Distance with the Driver– Where is it?

By Bruce Dowell
February 9, 2015


Take a guess….

What is the number one thing that students are constantly looking for?

The answer is more distance, especially distance with the driver. The chase for huge gains in distance is important to most players and their improvement, but it’s not always about clubhead speed, as many believe.

Driving Series

The things that I’m looking for include ball speed, smash factor, angle of attack, backspin rate, and vertical launch angle (VLA).

Surprisingly, clubhead speed ranks down the list of importance for me when both teaching and clubfitting.

How does spin rate, vertical launch angle (VLA) and ball speed can improve your current distance?
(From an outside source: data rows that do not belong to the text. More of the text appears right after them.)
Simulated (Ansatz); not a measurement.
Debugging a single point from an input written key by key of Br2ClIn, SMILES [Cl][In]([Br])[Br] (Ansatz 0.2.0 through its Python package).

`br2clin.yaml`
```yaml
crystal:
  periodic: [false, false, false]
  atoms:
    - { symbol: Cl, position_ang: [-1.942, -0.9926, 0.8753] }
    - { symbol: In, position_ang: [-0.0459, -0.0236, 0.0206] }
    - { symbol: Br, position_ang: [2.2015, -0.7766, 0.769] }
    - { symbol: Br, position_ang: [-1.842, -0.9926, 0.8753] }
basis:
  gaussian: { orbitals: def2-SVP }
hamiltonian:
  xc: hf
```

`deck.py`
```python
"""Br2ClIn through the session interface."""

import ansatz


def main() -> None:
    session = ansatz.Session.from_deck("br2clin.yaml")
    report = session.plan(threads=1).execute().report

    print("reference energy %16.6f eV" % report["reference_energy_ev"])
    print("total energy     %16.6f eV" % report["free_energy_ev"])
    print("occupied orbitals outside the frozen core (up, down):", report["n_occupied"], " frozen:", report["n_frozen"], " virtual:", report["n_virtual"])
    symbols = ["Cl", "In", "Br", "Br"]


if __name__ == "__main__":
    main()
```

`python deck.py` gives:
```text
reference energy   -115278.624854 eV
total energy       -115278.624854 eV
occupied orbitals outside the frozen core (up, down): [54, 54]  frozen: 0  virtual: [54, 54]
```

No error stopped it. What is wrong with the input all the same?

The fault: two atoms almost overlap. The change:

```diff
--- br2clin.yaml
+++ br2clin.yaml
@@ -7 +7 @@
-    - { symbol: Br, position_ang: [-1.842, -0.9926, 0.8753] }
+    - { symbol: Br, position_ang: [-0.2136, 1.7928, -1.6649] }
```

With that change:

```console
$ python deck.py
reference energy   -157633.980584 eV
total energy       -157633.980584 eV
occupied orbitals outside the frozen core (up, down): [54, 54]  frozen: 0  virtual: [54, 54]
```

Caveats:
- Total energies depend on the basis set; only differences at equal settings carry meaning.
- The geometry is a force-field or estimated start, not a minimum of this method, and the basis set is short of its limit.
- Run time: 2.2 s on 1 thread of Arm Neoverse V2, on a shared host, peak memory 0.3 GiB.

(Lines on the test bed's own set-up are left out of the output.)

I don’t initially work to increase club speed! Why?

First, most golfers already swing as fast as they can while still having an idea of where the ball is going to go.

Second, many also don’t have the time or desire to work out and do the things necessary to gain speed by building strength and fitness routines. I find that many will swing more aggressively as they gain confidence and see better, longer shots.

The first thing I’m looking at is the ball speed.

Something to note is:

  • If Player A swings his driver 100 MPH with 125 MPH ball speed (smash factor 1.25)
  • Player B swings his driver 100 MPH with 150 MPH ball speed (smash factor 1.50)

Player B will hit it further.

Player B will have contact more in the center of the face along with a much more efficient swing at 100 MPH. So I’d be working on the leaking power sources in the golf swing of Player A with the hopes to get him closer to Player B.

The next place for big gains is how the driver is working for a particular player.

Below is an example of the amazing distance changes a student can have when getting the right combination of smash factor, backspin rate, and VLA:


I use the FlightScope X2 radar unit with my students. One of the features is the shot optimizer, which shows how a shot would fly under optimal conditions. In the shot included here, the student would gain 39 yards with ideal launch conditions while gaining only three (3!!!!) MPH club head speed.

In the picture, you can see the player was averaging 98.9 MPH with a 1.45 Smash Factor. His Vertical Launch was 10.1 degrees and backspin rate was 2655. You can see the optimal shot blue line that travels a little over the green line that represents the shot patterns.

The optimal numbers shot launches higher, at 16.7 degrees, carries farther, with less spin, and still rolls the same amount as the other shots. The optimal amount of spin keeps the shot from ballooning and not getting maximum distance.

Here’s a thought for you:

Imagine you’ve got a water hose and someone is standing near you. You spray the person with a strong stream of water, and they run away from you. As you stand still, you try to keep spraying them as they run. As they get farther from you, you have to raise the nozzle and the stream of water to keep spraying them. If you hold it as the same height and keep the same trajectory, you won’t be able to hit them very long.

That’s how you want your tee shots to fly!

Do yourself a favor in 2015, and learn to maximize your distance with the driver. Get fit for your driver with a radar unit and learn how to use the club to see big increases. Swinging for the fences isn’t the only way to bomb your drives!